Was it difficult to perform at the Factory, knowing intimately how challenging the piece was?

Oh, yeah. I mean, family-wise, I'd end up having fights where it would be a question of whether or not I held Jason's views, and if I did I would be attacked, or not always attacked, but really questioned. I felt... I had to take responsibility for what I was saying on the stage, there was no choice. I had a ten year old cousin who came and who still asks me questions. It was such a way of opening up these things [about Jewish identity]. Alon [Nashman, another actor in the production] is a religious Jew and he had great difficulty, because he was [also] made responsible. You just couldn't get away from it, the questions to yourself and from everyone else.

Not to be sensationalist, but we've heard stories about people storming out of the run at the Factory.

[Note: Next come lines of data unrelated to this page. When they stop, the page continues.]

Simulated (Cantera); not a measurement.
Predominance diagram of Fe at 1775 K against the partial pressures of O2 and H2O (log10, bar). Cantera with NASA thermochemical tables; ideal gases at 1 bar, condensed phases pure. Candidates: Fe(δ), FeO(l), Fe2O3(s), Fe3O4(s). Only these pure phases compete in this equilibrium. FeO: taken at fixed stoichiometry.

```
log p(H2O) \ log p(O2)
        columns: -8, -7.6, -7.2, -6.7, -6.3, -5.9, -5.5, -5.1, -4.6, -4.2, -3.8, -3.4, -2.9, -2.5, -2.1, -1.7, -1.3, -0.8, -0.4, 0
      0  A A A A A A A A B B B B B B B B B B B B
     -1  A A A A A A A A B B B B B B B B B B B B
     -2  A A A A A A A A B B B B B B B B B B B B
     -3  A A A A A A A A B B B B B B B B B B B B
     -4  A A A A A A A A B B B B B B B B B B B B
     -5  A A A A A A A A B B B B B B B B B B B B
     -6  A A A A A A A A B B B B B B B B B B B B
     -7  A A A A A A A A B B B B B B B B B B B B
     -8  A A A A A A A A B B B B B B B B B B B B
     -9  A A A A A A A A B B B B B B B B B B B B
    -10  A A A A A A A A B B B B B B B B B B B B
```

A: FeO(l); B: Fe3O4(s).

There were people who walked out and stormed out. Five minutes before the show, we'd be told that there were Orthodox people in the front rows who looked very hostile, and we hadn't even begun. It was usually towards the end when the walkouts happened. I was playing Rabin's grand-daughter having sex while giving a eulogy-- I mean, this was just shocking... unfathomable, disgraceful for most people. Some of the disruptions would happen then.

Also, people couldn't take it when [the character of] Baruch Goldstein [who committed the massacre] came onto the stage to read his poem. On Saturday night this woman stood up right then and in full voice started speaking in Hebrew, and then about ten or fifteen people deliberately stood up and left the theatre. I don't think it was impromptu, but a "we're protesting" thing.

It sounds like a difficult performance.

[Felicia and I] were playing the judges and we were crying. It felt like when you have terrible, awful news that you have to give to someone that you love, and there was no backing out, I had to do it as part of the community. I'd never felt like that before. It affected a lot of people in the same way, not just the actors, because it put these feelings and ideas on the table that tend to be hidden. The former deputy minister of Education, Charles Pascal, called me six times to talk about it. Six times! He said he'd been thinking about these things for so long, and someone finally put it into words. He wound-up having dinner with my father.

That was the thing about Reading Hebron. Jason allowed all of it to show, all the tensions for modern Jews, and some people were very threatened by this, because like in any group of people who have been victimized, there is a fear of exposing weakness and fear of further attack and suffering.

So were people reacting to fear with outrage?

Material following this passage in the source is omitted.